Saturday, November 24, 2012

10 Simple Rules For Conducting Ethics Investigations


Ethics investigations can be quite complex and fraught with potential risks. Taking care with them will allow the company to avoid pitfalls in both a legal and human sense. Conduct investigations discreetly and carefully by planning the entire process. Determine who you should talk with initially, prepare the questions and approach you will take with potential witnesses or suspected parties and be open enough to add other potential witnesses, add questions or change approaches based on interview answers. Asking appropriate questions will get the best results.
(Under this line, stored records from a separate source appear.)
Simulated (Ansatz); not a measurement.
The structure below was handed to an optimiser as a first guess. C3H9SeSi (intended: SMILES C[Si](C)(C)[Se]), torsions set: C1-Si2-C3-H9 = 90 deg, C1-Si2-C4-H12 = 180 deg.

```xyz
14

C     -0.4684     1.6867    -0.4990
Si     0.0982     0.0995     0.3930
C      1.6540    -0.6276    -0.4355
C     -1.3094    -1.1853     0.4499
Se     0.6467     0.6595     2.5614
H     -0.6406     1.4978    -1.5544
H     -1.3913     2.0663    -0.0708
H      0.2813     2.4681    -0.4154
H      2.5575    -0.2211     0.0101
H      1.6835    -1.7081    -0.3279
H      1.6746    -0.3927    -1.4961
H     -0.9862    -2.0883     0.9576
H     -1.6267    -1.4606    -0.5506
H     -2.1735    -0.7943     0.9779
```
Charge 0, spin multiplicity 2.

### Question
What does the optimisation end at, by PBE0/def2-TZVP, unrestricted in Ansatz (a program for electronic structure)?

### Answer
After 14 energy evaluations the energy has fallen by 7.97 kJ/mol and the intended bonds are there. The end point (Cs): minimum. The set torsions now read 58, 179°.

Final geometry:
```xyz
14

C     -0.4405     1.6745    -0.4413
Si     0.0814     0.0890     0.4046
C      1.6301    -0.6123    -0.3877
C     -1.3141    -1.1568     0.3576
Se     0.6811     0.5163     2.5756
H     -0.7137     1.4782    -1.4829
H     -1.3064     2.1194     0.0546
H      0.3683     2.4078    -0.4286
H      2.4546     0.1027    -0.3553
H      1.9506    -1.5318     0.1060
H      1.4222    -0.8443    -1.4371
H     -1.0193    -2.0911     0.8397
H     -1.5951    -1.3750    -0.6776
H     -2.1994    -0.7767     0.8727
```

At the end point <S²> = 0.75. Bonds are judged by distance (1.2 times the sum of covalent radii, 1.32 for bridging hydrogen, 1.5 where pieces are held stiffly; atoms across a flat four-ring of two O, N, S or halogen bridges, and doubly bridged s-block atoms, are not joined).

  1. Get help - At ethics program setup or whenever you need them, determine subject matter experts that you can use to help in an ethics investigation. Especially when something is outside your area of expertise, you will need assistance to understand principles, procedures, capabilities, etc. Example: if you are an HR expert but the investigation will involve going over complex financial reports, get the help of an accounting expert. Obtain an agreement (in writing) from the expert that they are to keep all matters of the investigation confidential including whether or not there even is an investigation.
  2. Ask open-ended questions - When interviewing potential witnesses or suspected parties, ask questions that will get them talking. Asking yes or no questions will get yes or no answers. To get better, more useable information, ask open ended questions such as, "Tell me about your relationship with the rest of your team members" or "What more can you tell me about what you saw" or "What else should I know about John Doe here at work".
  3. Do not put words in the interviewee's mouth - Asking a witness, "Did you see Bob put his hand on Gretchen?" presupposes that something actually happened and uses your words instead of theirs to describe something. In an investigation, the interviewer is not the witness so do not allow yourself to get involved in "pre-answering" the questions. A better way to ask for this same information might be, "What, if anything, did you see happen when Bob and Gretchen were in the stock room?" or "What happened yesterday around 3PM".
  4. Don't stop asking questions too early - Keep asking questions until you are assured you have as much useable information as you can get, and do not stop the investigation too early. If you believe there is something important that someone can tell you, keep asking questions that will get those answers until you are sure you have done as much as you can (in other words don't waste time at dead ends either). Another great question is to ask, "Is there anything else you can provide me that would help me in this investigation?" This would allow a witness to produce documents, other witnesses, or other corroborating evidence of suspected incidents.
  5. Do not give a witness any indication that you do not believe their story - Witnesses want you to believe their story whether it is true or not. Do not give them an excuse to stop talking by indicating you do not believe their story. Any sign that you do not believe a witness or that you discount their story will give that witness an excuse to cease cooperating. In other words, badly handling a witness can make them dry up and you will get nothing further from them.
  6. Report facts only, not opinions - When writing the report after an interview, write only what the person said and be sure to report only facts the person witnessed. Including the witness' opinions or what they heard from someone else can get you into trouble both in trying to determine what really happened and if the witness or the suspected party legally challenges your final decision. The more you write opinions, anyone's opinions including your own, will create even more legal landmines. Writing the facts is critical to an ethical investigation.
  7. Verify statements as discreetly as possible - Whatever a witness tells you about what they saw or heard, attempt to verify it as discreetly as possible. Look at entry logs, sign-in logs, computer reports, other witness' statements or anything that will help you corroborate statements.
  8. Look under every rock and in every crevice - Do not be bashful about examining any legitimate resource for information. Of course, ahead of time, you must have a clear policy stating what the company may search on company premises and what it will not search. Then you must stick to that policy. Look in computer files and email, check in desks, or store rooms, check voice mail and phone records, and review video surveillance tapes to find whatever you need to investigate a report of an ethics violation. Be prepared, because some of this can get legally sticky. Check with your in-house counsel about what is legal in your state and what is not, but look everywhere that is legitimate.
  9. Never, never, never play "Good Cop, Bad Cop" - or any game for that matter. This type of thing is simply Hollywood drama. It has nothing to do with conducting real investigations. An investigator's best tool is his or her relationship with the interviewee and playing games destroys any chance of establishing a rapport with them. Leave this stuff to the movies and TV where it belongs.
  10. Never lie to anyone about what you know or do not know - Lying to a witness can be just as bad as playing other types of games with them, for it can destroy a solid relationship. If they ask how, who or why someone delivered a report or what someone else said, simply state that you cannot reveal anything about the investigation.